I was out of town for a few days, so my son helped out and fertilized my tank while I was away. Since I have no fish or other animals in the tank there wasn't anything else to do. My lights and CO2 are on automatic timers.

The day before I left, my nano diffuser and drop checker finally arrived from Singapore. I replaced my temporary bamboo diffuser, and a fine mist of CO2 streamed out of the new diffuser. The plants were looking great with the addition of CO2, and I was looking forward to seeing how much the plants would grow while I was away.

When I returned, I was shocked by what I found. A large area of hairgrass in the center of my tank was dead and brown. Large areas of bare substrate were visible. A few clusters of hairgrass along the side were dead or dying as well. I couldn't believe it. I immediately trimmed the hairgrass back in those area to remove all of the dead blades of grass, and I did a 50% water change and dosed some fertilizer.

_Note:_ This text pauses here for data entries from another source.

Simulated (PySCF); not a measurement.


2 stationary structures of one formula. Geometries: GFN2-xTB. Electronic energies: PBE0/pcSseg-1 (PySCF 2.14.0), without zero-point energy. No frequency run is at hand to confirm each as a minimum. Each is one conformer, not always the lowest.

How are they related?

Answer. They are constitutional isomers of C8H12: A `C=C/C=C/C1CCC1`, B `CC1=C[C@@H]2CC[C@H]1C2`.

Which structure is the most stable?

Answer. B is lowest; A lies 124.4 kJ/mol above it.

Here is the tank after the trimming of the dead hairgrass. It looks worse in person, as you can more clearly see the areas of bare substrate.

I don't know what caused the die-off, but I suspect it may be related to low-flow. Before I left town, I did a water change and turned down the flow to minimum on my HOB filter. I forgot to turn it back to full flow, so there was practically no water movement in the tank. When the tank was dosed, it's possible the fertz burned the grass or that simply the lack of movement caused the issue.

I am also experiencing some algae this week, and you can see some of that on the rocks in the image, above.

It's disappointing to lose so much of the hairgrass carpet, but hopefully it will recover quickly and send out new shoots. The other plants seem to be doing very well. The hemianthus glomeratus is loving the CO2, and the tops are twice as big as the bottoms. It will soon be time to trim and replant some of those stems to develop the thick bush effect behind the rocks.